The term 'natural capital' was first used in 1973 by E.F. Schumacher in his book Small Is Beautiful and was developed further by Herman Daly, Robert Costanza, and other founders of the science of Ecological Economics, as part of a comprehensive critique of the shortcomings of conventional economics. Natural capital is a concept central to economic assessment ecosystem services valuation which revolves around the idea, that non-human life produces goods and services that are essential to life. Thus, natural capital is essential to the sustainability of the economy.
In a traditional economic analysis of the factors of production, natural capital would usually be classified as "land" distinct from traditional "capital". The historical distinction between "land" and "capital" defined "land" as naturally occurring with a fixed supply, whereas "capital", as originally defined referred only to man-made goods. (e.g., Georgism) It is however, misleading to view "land" as if its productive capacity is fixed, because natural capital can be improved or degraded by the actions of man over time (see Tragedy of the Commons). Moreover, natural capital yields benefits and goods, such as timber or food, which can be harvested by humans. These benefits are similar to those realized by owners of infrastructural capital which yields more goods, such as a factory which produces automobiles just as an apple tree produces apples.
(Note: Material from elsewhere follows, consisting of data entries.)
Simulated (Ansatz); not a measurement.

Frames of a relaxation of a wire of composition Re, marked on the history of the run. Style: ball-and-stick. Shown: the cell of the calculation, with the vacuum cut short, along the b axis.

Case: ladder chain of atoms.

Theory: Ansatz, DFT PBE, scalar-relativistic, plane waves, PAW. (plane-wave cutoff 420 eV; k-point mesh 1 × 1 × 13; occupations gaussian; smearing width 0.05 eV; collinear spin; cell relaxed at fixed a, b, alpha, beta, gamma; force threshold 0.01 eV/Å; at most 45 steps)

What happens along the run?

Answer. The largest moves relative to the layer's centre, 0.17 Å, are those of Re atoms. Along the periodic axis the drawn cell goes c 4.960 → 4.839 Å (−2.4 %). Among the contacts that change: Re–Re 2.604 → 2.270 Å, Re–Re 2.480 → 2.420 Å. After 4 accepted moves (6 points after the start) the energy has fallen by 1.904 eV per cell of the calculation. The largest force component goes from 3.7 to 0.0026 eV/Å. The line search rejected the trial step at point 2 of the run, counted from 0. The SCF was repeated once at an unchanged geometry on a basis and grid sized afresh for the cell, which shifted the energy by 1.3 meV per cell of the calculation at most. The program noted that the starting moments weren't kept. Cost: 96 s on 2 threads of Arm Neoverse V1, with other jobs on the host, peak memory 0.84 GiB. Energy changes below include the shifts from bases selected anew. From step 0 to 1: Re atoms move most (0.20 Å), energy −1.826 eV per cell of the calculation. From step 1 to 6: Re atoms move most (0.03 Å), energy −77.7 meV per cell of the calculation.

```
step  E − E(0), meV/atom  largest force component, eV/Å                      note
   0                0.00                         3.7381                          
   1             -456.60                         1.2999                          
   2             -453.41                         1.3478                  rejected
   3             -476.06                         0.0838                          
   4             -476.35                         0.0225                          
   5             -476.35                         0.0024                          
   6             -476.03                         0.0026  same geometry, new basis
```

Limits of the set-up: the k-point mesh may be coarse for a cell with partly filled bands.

Ecologists are teaming up with economists to measure and express values of the wealth of ecosystems as a way of finding solutions to the biodiversity crisis. Some researchers have attempted to place a dollar figure on ecosystem services such as the value that the Canadian boreal forest's contribution to global ecosystem services. If ecologically intact, the boreal forest has an estimated value of US$3.7 trillion. The boreal forest ecosystem is one of the planet's great atmospheric regulators and it stores more carbon than any other biome on the planet. The annual value for ecological services of the Boreal Forest is estimated at US$93.2 billion, or 2.5 greater than the annual value of resource extraction.
The economic value of 17 ecosystem services for the entire biosphere (calculated in 1997) has an estimated average value of US$33 trillion per year. These ecological economic values are not currently included in calculations of national income accounts, the GDP and they have no price attributes because they exist mostly outside of the global markets. The loss of natural capital continues to accelerate and goes undetected or ignored by mainstream monetary analysis.
Within the international community the basic principle is not controversial, although much uncertainty exists over how best to value different aspects of ecological health, natural capital and ecosystem services. Full-cost accounting, triple bottom line, measuring well-being and other proposals for accounting reform often include suggestions to measure an "ecological deficit" or "natural deficit" alongside a social and financial deficit. It is difficult to measure such a deficit without some agreement on methods of valuation and auditing of at least the global forms of natural capital (e.g. value of air, water, soil).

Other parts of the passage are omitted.